The Banished Vault is a lovingly crafted space strategy game set in a beautifully bleak universe. Our review:
This year’s biggest space game, Starfield, makes a big deal of how its aesthetic is “NASA-punk”, a mix of real technology and cassette futurism that takes the industrial-space stylings that have been infinitely copied since Alien, and mixes them in with a good dose of real space travel technology to give the game a veneer of realism akin to movies like The Martian or Sunshine.
Whatever the aesthetic, you can be pretty sure that flying a spaceship in Starfield won’t be much different from driving a car in GTA, give or take a couple of degrees of freedom. The same is true of most space games, from No Man’s Sky or Elite Dangerous. Even in strategy games such as Stellaris, moving a fleet of space cruisers is functionally not much different from giving marching orders to your spearmen in Age of Empires.
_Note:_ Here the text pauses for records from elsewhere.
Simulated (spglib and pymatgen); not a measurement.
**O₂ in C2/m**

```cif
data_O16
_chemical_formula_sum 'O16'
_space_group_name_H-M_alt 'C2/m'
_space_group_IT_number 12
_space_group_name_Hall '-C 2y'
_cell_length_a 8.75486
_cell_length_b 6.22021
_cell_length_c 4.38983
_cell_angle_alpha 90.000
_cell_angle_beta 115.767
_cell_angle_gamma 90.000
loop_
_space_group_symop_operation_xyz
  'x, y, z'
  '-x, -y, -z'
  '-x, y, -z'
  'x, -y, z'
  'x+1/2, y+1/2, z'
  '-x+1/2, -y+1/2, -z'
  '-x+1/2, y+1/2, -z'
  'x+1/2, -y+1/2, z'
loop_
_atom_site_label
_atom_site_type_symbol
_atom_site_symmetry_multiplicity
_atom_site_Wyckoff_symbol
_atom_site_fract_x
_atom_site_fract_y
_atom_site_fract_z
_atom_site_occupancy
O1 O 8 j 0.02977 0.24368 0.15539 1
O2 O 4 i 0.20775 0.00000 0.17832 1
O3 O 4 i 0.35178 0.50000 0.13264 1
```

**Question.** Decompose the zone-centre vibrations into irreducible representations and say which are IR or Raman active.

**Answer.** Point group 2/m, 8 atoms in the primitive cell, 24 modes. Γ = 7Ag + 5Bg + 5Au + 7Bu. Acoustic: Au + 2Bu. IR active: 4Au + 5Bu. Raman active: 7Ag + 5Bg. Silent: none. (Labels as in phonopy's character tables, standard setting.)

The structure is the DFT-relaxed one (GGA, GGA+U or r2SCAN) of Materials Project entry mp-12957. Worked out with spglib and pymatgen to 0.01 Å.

This is not how things work in The Banished Vault. Distance is measured not in miles or kilometres, but in fuel. Every journey is a balancing act between fuel, thrust and engine efficiency. To undertake a long journey across a solar system uses up fuel, but fuel also takes up space in your meagre cargo holds, so you must gamble. Pack everything you need now, or hope you can produce what you need from where you land?
In terms of story and gameplay, The Banished Vault is perhaps closest to space roguelikes such as FTL or The Long Journey Home. But those are games set in populated universes full of space pirates and alien ships, and while both of those games offer your ship a slowly downward trajectory as your take damage and use up resources, neither can compete with the sheer bleak entropy of The Banished Vault’s world, where resources dwindle turn to turn as you travel through huge, dark and above all, empty universe.
Often, playing The Banished Vault feels like an adaptation of the famous and controversial science fiction story, The Cold Equations by Tom Godwin. Your every move is completely at the mercy of the numbers. But before we delve into those numbers, it is worth taking a look at the majestically grim setting The Banished Vault offers. While the merciless number-crunching of its gameplay is very NASA, The Banished Vault’s fiction has no such pretensions.
The game sets you in command of a gigantic, gothic space cathedral, drifting through space to stay one step ahead of an unstoppable oncoming darkness known only as ‘the Gloom’. Travel between star systems is long, and your crew survives not through faster-than-light travel, but through a kind of hyper sleep fuelled by a mysterious substance called Stasis. Your primary objective, in every system that you arrive at, is to find the raw materials to manufacture enough Stasis for your crew to sleep through to the next star.
The worldbuilding isn’t deep or intrusive, communicated primarily through black-and-white sketches and snippets of in-world holy texts or historical accounts scattered around the menus and manual. Most of the worldbuilding is visible through the game’s graphical interface itself.
You see, you navigate your giant space cathedral, its ships and the mining colonies it builds not through some omniscient camera that shows them all in situ, or through some kind of holographic interface. Instead, the interface is reminiscent of a game board, with your ships and buildings represented by playing pieces that recall the opening titles of Game of Thrones.
I’m a keen board gamer, but I’ve always thought it feels slightly redundant to have a video game interface that looks like a board game. Here, though, it fits. You can truly imagine the withered-looking space monks off-screen, slowly moving figures around a map as they try to scrape together enough resources for the next long sleep.
The Banished Vault leaves a lot of room for you to imagine what is in the gaps of the scant worldbuilding it provides, and it is a fascinating world to imagine. But the game’s primary mechanism for showing you this world is the game mechanics itself.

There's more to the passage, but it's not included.